How Western interventions in African affairs, even when well intentioned, produce bad results
THE LAST WORD | ANDREW M. MWENDA | On April 16 the U.S. government imposed travel restrictions on an unspecified number of unnamed Uganda government officials including members of their immediate families. The justification was their alleged role in handling of the riots that took place in the country in November last year and the conduct of elections all of which, the U.S. claims, undermine the democratic process and violate human rights. Of course it is within the sovereign right of the U.S. to deny anyone travel to their country. But the justification for this action and the intended purpose are both dubious.
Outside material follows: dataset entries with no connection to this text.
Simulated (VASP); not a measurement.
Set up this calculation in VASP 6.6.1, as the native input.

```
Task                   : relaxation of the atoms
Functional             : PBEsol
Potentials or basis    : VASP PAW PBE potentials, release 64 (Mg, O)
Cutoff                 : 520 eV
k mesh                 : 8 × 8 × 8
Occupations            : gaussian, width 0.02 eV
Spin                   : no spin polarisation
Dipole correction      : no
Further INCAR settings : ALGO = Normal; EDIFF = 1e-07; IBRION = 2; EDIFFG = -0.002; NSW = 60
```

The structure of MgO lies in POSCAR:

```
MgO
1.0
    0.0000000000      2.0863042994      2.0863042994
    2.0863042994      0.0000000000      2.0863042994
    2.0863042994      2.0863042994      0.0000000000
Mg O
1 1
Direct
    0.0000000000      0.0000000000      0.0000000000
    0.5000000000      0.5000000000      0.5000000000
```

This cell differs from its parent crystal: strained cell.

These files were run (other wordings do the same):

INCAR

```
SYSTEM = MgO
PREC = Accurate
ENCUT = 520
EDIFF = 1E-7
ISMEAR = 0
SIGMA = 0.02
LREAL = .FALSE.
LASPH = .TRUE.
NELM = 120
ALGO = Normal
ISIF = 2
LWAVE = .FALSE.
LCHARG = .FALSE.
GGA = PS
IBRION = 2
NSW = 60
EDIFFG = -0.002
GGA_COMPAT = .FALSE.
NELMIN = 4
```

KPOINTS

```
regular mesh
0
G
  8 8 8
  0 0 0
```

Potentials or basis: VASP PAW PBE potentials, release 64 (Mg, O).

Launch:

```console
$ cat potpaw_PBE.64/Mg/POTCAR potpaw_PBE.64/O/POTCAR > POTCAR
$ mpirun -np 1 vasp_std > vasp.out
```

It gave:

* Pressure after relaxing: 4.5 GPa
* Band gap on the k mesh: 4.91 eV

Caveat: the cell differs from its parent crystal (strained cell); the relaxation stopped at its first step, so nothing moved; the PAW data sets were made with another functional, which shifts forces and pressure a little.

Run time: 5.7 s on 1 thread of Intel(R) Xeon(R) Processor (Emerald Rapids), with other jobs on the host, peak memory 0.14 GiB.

Uganda’s opposition politicians, “human rights” and “civil society” activists are happy by these developments. Yet instead of promoting democratic development and increased respect for human rights (whatever that means in the American imagination) these actions are most likely going to achieve the opposite result. The lecturing and hectoring of leaders of poor countries by Western powers about how these countries should be governed is often counterproductive. It is rare to find a country that democratised and improved its human rights record because of these tactics.
From Cuba to North Korea to Iran, these actions tend to strengthen hardliners while isolating the liberal/moderate forces in these governments. They also tend to embolden the opposition and “civil society” groups to ignore the necessary internal compromises and accommodations with the incumbent administration that are vital for democratic development. Emboldened by the support of great powers, opposition parties and “civil society” groups now feel incentivised to make wild allegations and claims, take extremely radical, idealistic and unrealistic positions that make building a minimum consensus impossible.
Feeling this pressure, the government becomes more scared and develops a siege mentality. It begins to see all opposition as foreign agents and democracy as an external imposition. The hardliners inside the government, gain the upper hand, and call for increased repression. A free press becomes synonymous with foreign interference. Moderate forces lose ground. This creates a vicious cycle as Western powers respond with heightened rhetoric and tougher sanctions. The economy begins to contract hurting the poorest. That is the story of Zimbabwe under Robert Mugabe. It is hard to see any winners in the mess that engulfed that country.
There is a serious attitude problem in the West that has made it an enemy of the very democracy and human rights it seeks to promote. It is difficult to change the behavior of a country’s leadership through lecturing, hectoring and intimidation; especially when this is done in public. Quiet diplomacy can achieve much better results than public threats. Leaders everywhere need to show their people that they are independent and do not act out of cowardice and fear of foreign threats. This is a necessary part of their reputation to be leaders, or what they should be seen to be.
Secondly, the West has a condescending attitude towards Africans. Otherwise why do they feel it is their business to make Uganda democratic? Why don’t they believe that Ugandans, like them in their history, can struggle for democracy and human rights and succeed without their assistance? In the West, democracy was a product of internal struggle that was slow; lasting generations, and even centuries. There were no foreign lectures and threats. Why do they think Africa cannot follow a similar path?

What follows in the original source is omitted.